Some realities are permanent, emphatically including those that are the stock-in-trade of comedian Sid Caesar. He was the guest artist at last night's National Symphony Orchestra pops concert in the Kennedy Center Concert Hall, and 35 years melted away.

It would be hard to name anything that has not changed since the early 1950s when Caesar was as well known as Johnny Carson today. But his dialogues and pantomimes focused on basic human realities, and his truths have remained essentially the same: the worries of a man walking up the aisle to get married; the gestures and attitudes of a married couple quarreling; the hesitations of a boy at his first dance; and the powerless, self-centered world of a 6-month-old infant.

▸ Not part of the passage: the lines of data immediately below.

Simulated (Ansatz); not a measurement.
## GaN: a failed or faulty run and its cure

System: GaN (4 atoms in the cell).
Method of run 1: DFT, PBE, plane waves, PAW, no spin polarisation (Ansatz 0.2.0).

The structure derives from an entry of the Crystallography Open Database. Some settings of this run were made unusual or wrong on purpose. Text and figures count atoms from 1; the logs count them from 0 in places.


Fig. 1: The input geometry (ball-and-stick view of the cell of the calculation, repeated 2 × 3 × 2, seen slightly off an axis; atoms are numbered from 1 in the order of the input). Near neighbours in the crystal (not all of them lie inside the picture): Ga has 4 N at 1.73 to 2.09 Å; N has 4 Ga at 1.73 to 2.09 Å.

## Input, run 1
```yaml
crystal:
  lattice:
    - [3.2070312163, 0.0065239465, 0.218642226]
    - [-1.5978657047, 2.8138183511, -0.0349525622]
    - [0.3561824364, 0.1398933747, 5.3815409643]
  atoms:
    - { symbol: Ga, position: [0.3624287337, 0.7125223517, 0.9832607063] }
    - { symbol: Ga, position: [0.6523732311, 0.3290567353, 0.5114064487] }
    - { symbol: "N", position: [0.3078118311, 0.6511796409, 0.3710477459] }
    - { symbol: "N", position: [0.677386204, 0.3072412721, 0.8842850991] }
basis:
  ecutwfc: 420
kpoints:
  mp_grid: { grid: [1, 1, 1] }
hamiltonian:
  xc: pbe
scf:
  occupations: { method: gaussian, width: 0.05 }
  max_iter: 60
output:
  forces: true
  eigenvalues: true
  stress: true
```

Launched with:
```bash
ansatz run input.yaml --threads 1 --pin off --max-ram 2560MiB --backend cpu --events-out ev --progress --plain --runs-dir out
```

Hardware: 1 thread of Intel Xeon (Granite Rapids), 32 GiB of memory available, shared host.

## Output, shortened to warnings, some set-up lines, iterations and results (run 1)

Dealing in such hard-core realities, Sid Caesar has changed words and nuances in his routines to keep the material fresh. But he has not had to adapt any of it for the changing life styles of the '60s, '70s or '80s. When he recites a steamy passage from a Harlequin Romance first in English, then in his approximations of German, Italian and Japanese, time dissolves and we laugh as we (or our ancestors) did 35 years ago. When (in the persona of Professor Ludwig van Knowitall), he solemnly announces that "the main cause of divorce, unequivocally, is marriage," we smile at the tradition of such statements as much as the content of that particular sentence.

That's all very well, but one cannot help wondering: Why does he have a 100-piece orchestra sitting on the stage with him? In fact, for a while, it looked as though the National Symphony would have nothing to do but play a few bars of Mendelssohn's Wedding March or "Rock-a-Bye, Baby." But he had two routines that required an orchestra, and they were among the best of the evening.

In the first, Caesar and his associate Gerrianne Raphael mimed a married couple having an argument, with their gestures precisely choreographed to the first movement of Beethoven's Fifth Symphony. It was the kind of routine that has to be perfect to work at all, and it worked beautifully. In the second routine, Caesar sat at an imaginary piano and played the first movement of Grieg's Piano Concerto in synchronization with the actual playing of his music director, Elliot Finkel. Caesar injured the little finger of his left hand by snapping out a chord too vigorously, and momentarily disabled all his fingers when the invisible lid of his imaginary piano came crashing down on his hands. He also fiddled outrageously with the tempos, rhythm and phrasing, but Finkel synchronized the piano sound with him precisely.

Before intermission, guest conductor William McGlaughlin conducted capable interpretations of Dukas' Fanfare from "La Peri," Strauss' "Tales From the Vienna Woods" and three dances from Falla's "The Three-Cornered Hat." The program will be repeated tonight.